I would highly recomend to use a schmitt trigger circuit when connecting signals with slow rise/fall to the interrupt inputs of an 8051.

The CPU could see multiple interrups with a high frequency while the signal is in an undefined state (neither logical high nor logical low).

But I would try it in practice maybe the interrupt inputs have a schmitt trigger behavour :)

Just my two cents ...
 

Hi,
you can debounce by software.
Normally slow signals can be triggered to with an interrupt. The moment when the trigger occurs is not precise to the edge of the signal any more. This can now drift by temperature etc.

One thing you can do is leave away your capacitor. when first receiving a rising edge you can disable your interrupt and reenable after a certain timeout period. if the signal than is stable on high level you can reprogram trigger direction to high-low transition. and so on.

Do you really need an interrupt to test a switch ???

hope it helps,

aOxOmOx
 

I do need interrupt since I have to measure the RPM of a shaft recisely.

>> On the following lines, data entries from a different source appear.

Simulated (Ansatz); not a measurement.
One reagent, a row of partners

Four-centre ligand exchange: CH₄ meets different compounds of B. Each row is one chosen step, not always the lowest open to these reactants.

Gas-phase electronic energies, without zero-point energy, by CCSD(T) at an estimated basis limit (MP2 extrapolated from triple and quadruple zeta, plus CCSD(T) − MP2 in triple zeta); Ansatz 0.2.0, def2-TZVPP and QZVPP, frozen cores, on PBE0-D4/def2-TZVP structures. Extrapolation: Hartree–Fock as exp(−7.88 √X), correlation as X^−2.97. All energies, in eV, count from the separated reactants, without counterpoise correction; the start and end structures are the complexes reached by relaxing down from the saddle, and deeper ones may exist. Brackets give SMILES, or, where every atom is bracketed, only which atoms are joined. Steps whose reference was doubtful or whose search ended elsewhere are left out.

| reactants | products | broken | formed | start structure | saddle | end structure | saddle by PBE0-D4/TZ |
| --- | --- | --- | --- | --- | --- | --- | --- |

My question is that when a signal is falling slowly (negative edge trigger interrupt) but steadily, the interrupt logic will only see the negative edge once. Or is it.
 

But what if you will use level triggered interrupt . The soec sayss the only requirements - external interrupt signal must be dissappeared before ISR touine will be finished , otherwise new interrupt will be generated .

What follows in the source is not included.